05/07/2005 Johnnyboy

I showed yesterday’s post to someone and they gave me the critic “How gloomy!”. I disagree, of course. But that was yesterday.

Today I had to bring my car to the garage in Kingston for its checkup, plus a few other things. My appointment was for 8am, so I woke up at 6:30. Unfortunately I tossed and turned until 2:30 last night, so right now I’m pretty bushed. I think I’ll go back to my bed and snooze through lunch. I also had to rent a car for the 2 days that mine will be in the shop and I had little choices at the rental place other than a GMC Envoy. It is huge compared to what I usually drive and I feel very uncomfortable driving the thing. It seems to hog the road, and on the little roads I drive on, there is no room for error on the shoulder. I found myself crossing the double yellow line many times on my way home this morning. It also guzzles gas. I’ll use it only when absolutely necessary, I think, and borrow another car from a friend when I’m not .

I worry about a great many things these days, and I know that I shouldn’t. I really have it made. I need to write a gratitude list to remind myself of all the gifts I have today.

1.A life of sobriety
2.Opportunities to grow
3.Safety, housing, and food
4.My loving family
5.Achievable and relevant goals

I also need to remember that although I have done some pretty bad things in the past, I am not a bad person. I have taken responsibility for and paid the price for those acts committed while under the influence of alcohol and drugs. My future, as well as just today, is perfectly clean and good. My ego-driven self pity tells me that I am not worthy of friendships or love, and that I will be alone forever. I am trying to understand that these are the thoughts that keep me isolated and lonely. I miss having a girlfriend and those intimate moments that are not all about sex. The quiet conversations, side by side, heads on pillows, before sleep. My past tells me that no one would want me. I am trying not to listen to those voices that say I am ugly, stupid, and bad.

These voices make me toss and turn at night while they point their bony fingers in my face.

Johnnyboy

Happy 4th of July…

04/07/2005 Johnnyboy

I wonder how many blogs are being started with that phrase this morning? Probably more than we can imagine. Well, so be it. I had so much in my head a few minutes ago, as I was making my coffee, and it all sounded so good, so witty, so pithy and relevant. Now most of it is gone. What is left is the knowledge that even though I have lived in the USA for all of my life, I was not born in the USA. I am very happy about that. I was born in Ireland, while my parents were traveling about Europe. That lucky dual-citizenship gives me 2 passports, one US and one the coveted Republic of Ireland. I am also an EU citizen and am allowed to vote in EU elections, if I so choose. To be honest, I know very little about Irish politics, and not so much about European politics as a whole. If there is one thing I have learned it is that politicians are the same everywhere. The Europeans know this very well. Pols are a class all to themselves. They are understood to be ‘do-nothing’ types who, if it weren’t for running for some kind of office, would be hanging around the pub spouting their rhetoric. There is a kind of sympathy and compassion held for the poor soul who never figured out how to be happy with his life and ends up trying to run the lives of others. Of course this doesn’t apply to beloved leaders and revolutionaries like Havel and Yushchenko who arrived to steal away the country from the corruption of the Old Guard and return it to the people.
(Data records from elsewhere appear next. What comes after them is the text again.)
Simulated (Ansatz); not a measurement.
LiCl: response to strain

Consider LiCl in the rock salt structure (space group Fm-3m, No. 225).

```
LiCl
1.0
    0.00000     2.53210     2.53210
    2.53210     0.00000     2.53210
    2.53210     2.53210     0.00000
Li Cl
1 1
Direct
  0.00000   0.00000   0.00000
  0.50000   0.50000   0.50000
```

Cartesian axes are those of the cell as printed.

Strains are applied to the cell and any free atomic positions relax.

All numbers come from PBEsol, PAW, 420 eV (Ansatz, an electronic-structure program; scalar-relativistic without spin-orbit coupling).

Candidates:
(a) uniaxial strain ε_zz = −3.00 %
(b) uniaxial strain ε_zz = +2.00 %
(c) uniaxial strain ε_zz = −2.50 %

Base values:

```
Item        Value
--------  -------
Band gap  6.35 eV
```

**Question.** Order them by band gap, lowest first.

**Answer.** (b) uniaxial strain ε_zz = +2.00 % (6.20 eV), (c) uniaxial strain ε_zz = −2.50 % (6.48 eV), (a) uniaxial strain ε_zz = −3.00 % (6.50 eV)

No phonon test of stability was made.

There is the opposite side of the fence as well. There have been, and always will be, charismatic snake-oil salesmen who will roll into town, charm the pants off of your wife, eat dinner in your home, and steal your money. The amazing thing is that, in the end, if you’re not careful, you’ll thank them and invite them back. These folks never work for the common good, and always end their careers amidst scandal, shame, and death. Do I need to list some names?
How about Eva and Juan Peron, Slobodan Milosovic, Pol Pot, ad nauseum. Failed actors, mediocre colonels, tinhat politicians, and sons and daughters of the idle rich all make excellent despots. I think it has something to do with knowing how to throw a good cocktail party. It’s all window dressing and no substance. Kind of like those people who festoon their cars and homes with American flags, lest anyone think otherwise of them. What are they compensating for?
One flag is enough, for god’s sake. Something so garish and gaudy shouldn’t be flaunted so highly nor should it be wrapped to tightly around the person who decides to wave it.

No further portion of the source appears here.